# Write as an addition of 2 irreducible fractions (3x-2)/(x-3)(x+1)

neela | Student

Let (3x-2/(x-3)(x+1) = A/(x-3)+B/(x+1) .The right side is the sum of two irreduces fractions We decide A and B, as follows:

Multiply both sides by  (x-3) and (x+1) . Then we get:

3x-2 = A(x+1)+B(x-3)........................(1)

Put x = 3 in (1):

3*3-2  = A(3+1) +B*0

7  = 4A.

x = 7/4.

Now put x=-1 in (1):

3(-1)-2 = A*0+B(-1-3)

-3-2 = -4B.

4B = 5

B = 5/4 = 5/4.

Therefore A = 7/4 and B = 5/2

(3x-2)/(x-3)(x+1) = 7/(4(x-3)) + 5/(4(x+1))

giorgiana1976 | Student

We'll write the ratio as a sum or difference of 2 irreducible ratios in this way:

(3x-2)/(x-3)(x+1) = A/(x-3) + B/(x+1)

We notice that the numerator of the original ratio is a linear function and the denominator is a quadratic function.

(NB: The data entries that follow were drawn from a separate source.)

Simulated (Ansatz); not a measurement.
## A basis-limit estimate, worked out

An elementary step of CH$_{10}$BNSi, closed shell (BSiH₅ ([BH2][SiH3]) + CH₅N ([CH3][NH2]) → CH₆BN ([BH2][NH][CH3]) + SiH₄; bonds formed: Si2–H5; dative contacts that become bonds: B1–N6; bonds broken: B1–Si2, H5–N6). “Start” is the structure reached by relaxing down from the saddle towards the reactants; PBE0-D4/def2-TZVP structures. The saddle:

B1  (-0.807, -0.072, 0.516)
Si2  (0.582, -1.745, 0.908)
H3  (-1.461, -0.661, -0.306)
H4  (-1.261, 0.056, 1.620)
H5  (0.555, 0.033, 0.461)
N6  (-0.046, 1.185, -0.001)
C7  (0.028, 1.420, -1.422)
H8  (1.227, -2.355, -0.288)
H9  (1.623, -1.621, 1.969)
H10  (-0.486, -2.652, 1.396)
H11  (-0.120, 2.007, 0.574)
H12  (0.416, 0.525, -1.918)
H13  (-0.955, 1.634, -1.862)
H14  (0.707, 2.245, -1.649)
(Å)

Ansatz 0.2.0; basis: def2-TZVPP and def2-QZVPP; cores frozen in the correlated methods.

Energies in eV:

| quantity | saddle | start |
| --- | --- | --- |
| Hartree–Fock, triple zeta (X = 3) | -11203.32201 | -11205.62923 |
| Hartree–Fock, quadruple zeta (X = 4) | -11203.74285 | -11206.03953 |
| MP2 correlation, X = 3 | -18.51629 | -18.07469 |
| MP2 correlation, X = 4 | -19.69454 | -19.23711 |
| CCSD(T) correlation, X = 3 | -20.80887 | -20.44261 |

The irreducible ratios from the right side have as numerators constant functions and as denominators, linear functions.

We'll calculate LCD of the 2 ratios from the right side.

The LCD is the same with the denominator from the left side.

LCD = (x-3)(x+1)

The expression will become:

(3x-2) = A(x+1) + B(x-3)

We'll remove the brackets:

3x - 2 = Ax + A + Bx - 3B

We'll combine like terms form the right side:

3x - 2 = x(A+B) + (A-3B)

If the expressions from both sides are equal, then the correspondent coefficients are equals:

3 = A+B

-2 = A - 3B

We'll use the symmetric property:

A+B = 3 (1)

A - 3B = -2 (2)

We'll multiply (1) by 3:

3A+3B = 9 (3)

3A+3B+A - 3B = 9-2

We'll eliminate like terms:

4A = 7

We'll divide by 4:

A = 7/4

We'll substitute A in (1):

A+B = 3

7/4 + B = 3

B = 3 - 7/4

B = (12-7)/4

B = 5/4

(3x-2)/(x-3)(x+1) = 74/(x-3) + 5/4(x+1)